And then, sometime in the mid-2000s, The Walt Disney Company approached them about forming a relaunch of the group with child actors performing the band’s back catalog of erratic, often sexual, Post-Punk oddball songs and calling it Devo 2.0.
I’d like to say a few things to the person at Disney who came up with this idea. First, I’m sorry you lost your job. That must have been very tough for you and your family. Second, thank you. Thank you so much.
We may never discover who this person was, but, as a staunch Devo fan, I’ve been trying to wrap my head around the intricacies of Disney’s decision since I learned about Devo 2.0. I won’t claim to have any real answers, but I can try to take a few shots in the dark as to why a company like Disney would invest its time and energy into kids singing Punk songs originally written by artists who were first inspired after seeing the Ohio National Guard murder protesters at Kent State.
Previously, Disney, and its record label Disney Sound, had partnered with another geek band in They Might Be Giants to release an album of songs for the four to eight-year old demographic. 2005’s Here Come The ABC’s won Parenting Magazine’s Children’s DVD of the Year award, two National Parenting Publication Awards, and went to #1 on Billboard’s Children’s Music charts. The mid-2000s were also the prime years for these tween-centric music machines. Maybe Disney had caught wind that Nickelodeon had recently bought the rights for an independent film released in 2005 that would later incubate into The Naked Brothers Band series. Maybe they were getting excited about The Cheetah Girl’s recent breakthrough after the group’s film debut a few years earlier. Either way, it’s surreal to think that in 2005, Disney was simultaneously putting its chips down on both Devo 2.0 and Hannah Montana.

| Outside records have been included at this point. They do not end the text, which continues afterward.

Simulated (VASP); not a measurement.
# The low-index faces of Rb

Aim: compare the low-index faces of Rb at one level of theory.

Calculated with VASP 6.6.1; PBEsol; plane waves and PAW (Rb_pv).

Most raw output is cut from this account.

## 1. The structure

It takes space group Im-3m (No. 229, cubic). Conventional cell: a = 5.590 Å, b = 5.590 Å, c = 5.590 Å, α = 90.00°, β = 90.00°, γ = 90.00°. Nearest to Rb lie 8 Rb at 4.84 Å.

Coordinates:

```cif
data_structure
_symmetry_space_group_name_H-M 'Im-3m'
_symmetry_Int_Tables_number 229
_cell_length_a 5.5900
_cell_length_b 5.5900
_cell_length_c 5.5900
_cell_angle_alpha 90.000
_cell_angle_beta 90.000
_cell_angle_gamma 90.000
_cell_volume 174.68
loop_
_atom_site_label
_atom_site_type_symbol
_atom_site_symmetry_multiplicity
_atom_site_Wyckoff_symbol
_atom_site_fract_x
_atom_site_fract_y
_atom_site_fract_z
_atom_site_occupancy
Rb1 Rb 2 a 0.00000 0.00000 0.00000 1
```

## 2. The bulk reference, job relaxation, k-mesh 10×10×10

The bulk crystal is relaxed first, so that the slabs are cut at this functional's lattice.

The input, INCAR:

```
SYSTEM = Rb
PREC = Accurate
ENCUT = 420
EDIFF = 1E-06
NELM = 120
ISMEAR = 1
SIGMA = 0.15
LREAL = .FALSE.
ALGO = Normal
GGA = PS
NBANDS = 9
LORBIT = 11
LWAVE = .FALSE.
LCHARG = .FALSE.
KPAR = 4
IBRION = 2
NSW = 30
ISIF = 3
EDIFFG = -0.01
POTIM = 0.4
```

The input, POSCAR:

Devo 2.0 (sometimes stylistically referred to as Dev2.0) was constructed of five children between the ages of ten and fifteen. Nicole Stoehr was chosen as the lead singer and frontwoman after Gerald Casale saw thousands of auditions, stopped, and declared that “she [was] was simply the best choice.” Other highlights of the casting process include keyboardist Jackie Emerson, who would later be cast as Foxface in the first Hunger Games movie; guitarist Nathan Norman, who appeared in commercials for Honeycombs cereal before joining the band; bassist Michael Gossard, who formed an Indie Rock band called ACIDIC years after the failed project; and Kane Ritchotte, who played drums for the unnervingly punctuated Portugal. The Man on various tours until his departure in 2014. With each individual member going on to have a bright future, it can be noted that Disney and Devo made almost all of the right choices with the formation of the band. Nevertheless, Devo snickered amongst themselves knowing that they pulled the wool over on The Walt Disney Company by convincing them that it would be a fantastic idea to get a prepubescent girl to sing about “an aroma of undefined love,” having an “uncontrollable urge,” heading for “the pleasure burn,” and then letting them front the cash.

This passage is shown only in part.